Local governments and electricity companies are to blame for New Zealand's inflation rate being much higher than it should have been for the past 10 years.

They have raised their prices between 5 and 8 per cent each year for the past decade, despite being semi-regulated and mostly publicly owned.

Although the rates have trended down since 2004, they are still much higher than the Reserve Bank's 1 to 3 per cent inflation target. And that persistent inflation has acted like a type of plaque in the arteries of the economy, putting up its blood pressure of inflation, interest rates and the exchange rate.

Without that persistent inflation at two and three times the rate in the rest of the economy, New Zealand's interest rates and currency would have been significantly lower.


I've always wondered why Reserve Bank Governors Graeme Wheeler and Alan Bollard haven't convened a conference of mayors and CEOs of councils, electricity generator-retailers and lines companies to read them the riot act.

These mayors and CEOs no doubt believed they were doing the right thing for their shareholders, ratepayers and customers.

They argued they needed to increase rates and electricity prices to justify investing in infrastructure that had been under-invested in through the 1980s and 1990s.

Councils said they had extra responsibilities under the "four well-beings" policy of the 2002 Local Government Act to improve the social, economic, environmental, and cultural well-being of their communities.

Electricity generators, lines companies and Transpower argued they needed to lift prices to pay for extra generation and more reliable networks to ensure the five-week power shutdown in central Auckland in 1998 never happened again.

These were all laudable aims. But the consequences were much worse than the benefits gained. These two uncompetitive sectors imposed a massive price on exporters and those competing with imports.

The Reserve Bank's hard-wired focus on keeping inflation between 1 and 3 per cent meant it had no choice but to react with higher interest rates that helped make the New Zealand dollar 10 to 25 per cent over-valued relative to commodity prices and our current account deficit.

This crunched the size of New Zealand's tourism sector down from almost 10 per cent of GDP in the early 2000s to around 8 per cent now.


Their persistent inflation has
acted like a type of plaque in
the arteries of the economy.

Manufacturing's share of the economy has suffered a similar fate.

In response, and unlike the local government and electricity sectors, these tradeable sectors rolled up their sleeves and whittled down costs. They came up with innovative ways to use technology and have improved their productivity.
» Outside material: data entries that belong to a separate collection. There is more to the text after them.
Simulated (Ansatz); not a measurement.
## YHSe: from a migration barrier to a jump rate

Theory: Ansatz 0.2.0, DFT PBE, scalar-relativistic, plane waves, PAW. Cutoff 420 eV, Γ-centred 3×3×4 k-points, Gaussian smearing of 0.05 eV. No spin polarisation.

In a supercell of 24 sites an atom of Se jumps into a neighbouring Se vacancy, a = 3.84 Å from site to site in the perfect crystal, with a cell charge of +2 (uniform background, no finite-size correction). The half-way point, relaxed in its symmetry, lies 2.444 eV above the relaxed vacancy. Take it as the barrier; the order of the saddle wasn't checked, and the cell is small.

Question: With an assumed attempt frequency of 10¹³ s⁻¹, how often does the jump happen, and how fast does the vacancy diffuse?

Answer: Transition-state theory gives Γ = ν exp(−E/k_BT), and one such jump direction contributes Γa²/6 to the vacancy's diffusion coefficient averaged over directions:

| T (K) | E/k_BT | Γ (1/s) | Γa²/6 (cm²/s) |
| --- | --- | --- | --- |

It need not have been like this. In any area where there is no competition, the regulators should keep the pressure on to improve productivity and ensure the price-setters don't just increase prices to solve any problem.

Until recently, local government fees and charges were essentially unregulated. In theory, the electricity industry is regulated by the Commerce Commission, but its mandate was to ensure generators and lines companies didn't make too much money and ran reliable networks. There appeared no mandate to keep price inflation under control.

The best example of where regulation did work to bear down on prices was telecommunications. Repeated and persistent interventions to ensure number portability, the breaking up of Telecom and the encouragement of mobile competition all helped to keep inflation low and actually create deflation since 2011.

The Reserve Bank refers to this structural fall in telecommunications costs as the "2 Degrees effect" and it has helped keep interest rates low since 2008.

If only the Reserve Bank could encourage regulators, politicians, ratepayers and voters to intervene as effectively with local governments and electricity companies to create many more such "2 Degrees effects", New Zealand might not have the structurally inbuilt high currency and interest rates that are so damaging to the real economy.

A summit might do the trick, if only to shame these two culprits into acknowledging the pain they have caused consumers and producers.